President Trump reignited discussion around his controversial travel ban through a series of early morning tweets on Monday, in a move legal experts say could ultimately cripple his administration’s chances of restoring the ban through the Supreme Court. In these tweets, the president blew a giant hole in his legal case when he insisted that his immigration executive order be called a “travel ban.”
“People, the lawyers and the courts can call it whatever they want, but I am calling it what we need and what it is, a TRAVEL BAN!” Trump’s tweet declared.
Legal experts believe Trump’s latest tweets will likely destroy any possible chance of winning at the Supreme Court. The Department of Justice (DOJ) has asked the high court to hear the travel ban case, which has been struck down multiple times by lower courts.
But why are the president’s tweets such a legal foot-in-mouth moment?
For starters, the language is in direct contrast to what Trump’s lawyers have been arguing all along—that the executive order is not a ban. Trump’s aides have likewise defended the order, reiterating that it is merely a “temporary pause” that allows for “extreme vetting.”
Admitting that the executive order is indeed a travel ban puts the administration in a precarious position—federal courts across the country have considered the president’s own statements, tweets, and interviews when ordering a freeze on the ban.
DOJ attorneys argued, however, that some of Trump’s statements should not count as evidence. For instance, they reason that Trump’s proposal for a “Muslim ban” on the campaign trail should not be taken into consideration now that he is president. Only the text of the order itself, they say, should be analyzed in court. But there will be no need for the courts to reach back to his candidacy now when he is providing them with new statements that contradict DOJ lawyers.
Attorneys of varying political stripes appeared to draw the same conclusion about the ill-fated tweets.
George T. Conway III, who was Trump’s nominee for assistant attorney general for the civil division before withdrawing last week, commented on Twitter: “These tweets may make some ppl feel better, but they certainly won’t help the [Office of the Solicitor General] get 5 votes in [the Supreme Court in favor of the executive order], which is what actually matters.” Borrowing from Trump’s own rhetoric, he closed out the post with a simple declaration: “Sad.”

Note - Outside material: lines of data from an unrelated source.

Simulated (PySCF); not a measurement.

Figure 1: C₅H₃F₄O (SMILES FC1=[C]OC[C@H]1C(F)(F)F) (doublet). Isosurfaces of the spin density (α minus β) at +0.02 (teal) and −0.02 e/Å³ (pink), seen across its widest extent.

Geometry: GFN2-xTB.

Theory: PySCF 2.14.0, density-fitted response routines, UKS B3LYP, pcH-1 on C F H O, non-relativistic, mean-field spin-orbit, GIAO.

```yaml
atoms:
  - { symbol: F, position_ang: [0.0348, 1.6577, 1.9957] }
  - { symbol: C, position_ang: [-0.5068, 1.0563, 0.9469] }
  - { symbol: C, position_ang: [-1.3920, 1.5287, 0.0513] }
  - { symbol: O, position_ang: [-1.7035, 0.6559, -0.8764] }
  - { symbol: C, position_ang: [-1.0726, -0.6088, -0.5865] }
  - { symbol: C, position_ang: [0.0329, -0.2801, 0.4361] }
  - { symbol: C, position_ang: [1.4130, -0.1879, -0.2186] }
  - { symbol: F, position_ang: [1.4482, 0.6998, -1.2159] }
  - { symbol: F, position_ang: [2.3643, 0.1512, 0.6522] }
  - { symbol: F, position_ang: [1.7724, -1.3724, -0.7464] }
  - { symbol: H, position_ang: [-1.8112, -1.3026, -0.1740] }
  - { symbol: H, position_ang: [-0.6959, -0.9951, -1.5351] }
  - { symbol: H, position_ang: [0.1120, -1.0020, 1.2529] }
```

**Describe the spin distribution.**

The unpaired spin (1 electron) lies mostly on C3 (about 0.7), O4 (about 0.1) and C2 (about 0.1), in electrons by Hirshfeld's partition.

Omar Jadwat, an American Civil Liberties Union lawyer challenging the order, shared similar sentiments: “It just adds to the mountain of already existing evidence that the government has had to ask the court over and over to ignore. Blinding the courts to a reality that everyone else is aware of is never an attractive position, but is especially problematic when you have to ignore in real time what’s being said by the president of the United States.”
Trump’s last attempt to push his travel ban through the courts ended with the judges concluding that it “drips with religious intolerance, animus, and discrimination.” Should Trump’s telling tweets be considered again, the Supreme Court ought to find the same levels of bigotry in plain sight.